Twitter is amazing, not only it brings together people from all across the world, but any two or three people can randomly jump in to a conversation and can have a whale of a time together. If you are lucky, you can annoy other people to hell and have fun at their expense (some may call it trolling, but if you do not tag them, I would not call it that). It all gets funnier if the people you make fun of are Z list celebrities who probably google their names every 15 minutes (or more often).
Another friend on twitter and I have had doubts about a Jemima Khan profile on twitter (that was way before she got the blue tick) and we were not sure if it was a genuine account or not. So in a conversation last night we wondered if it was a fake Jemima Khan account or a genuine one. Apparently she saw that, got pissed and in order to prove that she is the real McCoy she scanned her passport with all the details and put it up on twitter! I mean I know she is a blonde and not particularly bright (she married Imran Khan for heaven’s sake) but who puts up their passport on a public twitter account which is open for all?
As if that was not enough drama, some desi men with fantasies of skinny blonde British women falling for them jumped in acting like knights in shining armor advising Jemima to remove her passport details. She then put up another photo of her passport – minus the details – on twitter (she has later removed them both but a pal from across the border saved that passport photo & emailed it to me). I mean what were those gentlemen thinking, she has had her fill of Desi men, she is not gonna fall for another one. One desi dude in one lifetime was enough, dontcha think?
Anyways, that got me started along with two other tweeters, Naheed and Mirza on all things Jemima and her erstwhile husband. Mirza shared that in another century, Liz Hurley and Imran Khan had dated. The made me recall that in the same century, Liz Hurley and Hugh grant also dated and then Imran Khan got married to Jemima and then Jemima dated Hugh Grant and now perhaps Imran Khan is dating the whole Tehreek-e-Taliban Pakistan which makes it kinda really kinky circle. Mirza then suggested that maybe it’s time Imran Khan and Hugh Grant should get up close and personal. In any case, Jemima has beaten Mr. Khan when it comes to getting intimate with famous people of the same sex – remember the lip lock between Kate Moss and Jemima (it generates 183,000 links if you google it – in case anyone wanted to know that).

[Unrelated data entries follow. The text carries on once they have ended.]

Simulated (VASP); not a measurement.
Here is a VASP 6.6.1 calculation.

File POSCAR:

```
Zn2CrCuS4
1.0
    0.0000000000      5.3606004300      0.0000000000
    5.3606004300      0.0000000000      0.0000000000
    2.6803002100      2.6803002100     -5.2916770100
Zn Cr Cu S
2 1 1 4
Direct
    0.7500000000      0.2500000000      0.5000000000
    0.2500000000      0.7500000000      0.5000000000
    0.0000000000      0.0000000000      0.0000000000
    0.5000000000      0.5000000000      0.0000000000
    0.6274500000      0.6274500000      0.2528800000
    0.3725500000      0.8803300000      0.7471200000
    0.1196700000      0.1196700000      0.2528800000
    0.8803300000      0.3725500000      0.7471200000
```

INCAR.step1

By that time, Jemima Khan got really angry and gave me two names; twalker (that’s twitter stalker) and tweak (twitter freak). Now I am all game for name calling but they have to be smart and inventive. If only Ms Goldsmith had actually spent some time in college in her younger days instead of playing house with an aging Lothario, she would have known that tweak is actually a proper English word found in all major English language dictionaries. Her exact tweet was something like this: “What a relief to discover you can block the tweaks (twitter freaks). I’m banishing dissidents like a despot.” Even the statement was kind of a let down. After writing ‘expert’ articles on democracy in Pakistan in esteemed publications like Vogue and Harper’s, I never expected such naked despotic glee from Ms Goldsmith.
We decided to let go of Ms Goldsmith and stick to her former and far juicier half. Naheed asked us if Imran Khan has remarried and then started listing the names of all the women Imran Khan has ever been with but I suggested that we need to leave that alone. After all, if one starts listing all of Imran Khan’s conquests, 140 characters wouldn’t be able to do him any justice. That man has been very very busy for most of his adult life and he is in now in his late 50s.
As far as Imran’s second round at nuptials is concerned, I have a feeling he will do a complete turnaround. In the past, much to chagrin of all the aunties (who were not really aunties back then) he had almost exclusively dated foreigners. Now, in his new Maseeha-e-Islam avatar, he will only take the plunge when ‘Qaum ki Beti’ Aafia Siddiqui returns. Imagine a wedding invite that says ‘Imran Khan weds Aafia Siddiqui’, would it not be a Jamat-e-Islami and Talibaan wet dream? If Ms Siddiqui agrees to marry Imran Khan, then nothing can stop him from becoming the most powerful man in Pakistan.
Naheed disagreed with me. She believes that Aafia Siddiqui will sell Imran Khan at the juma bazaar for a bucketful of ammonium nitrate, which got me thinking. Ms. Siddiqui is a paak baaz Muslim woman, she will probably not agree to a union with a former play boy who has been with MTV VJs (tauba tauba haram). In any case, if the choice of her last husband, Ammar al-Baluchi, a nephew of the 9/11 mastermind, Khalid Sheikh Mohammed and ten years her junior, is any indication of her taste, she is into young Jihadist boy toys, not old Romeos like Imran Khan.
PS: I still have Jemima’s passport shot with me but I chose not to publish it, for obvious reasons.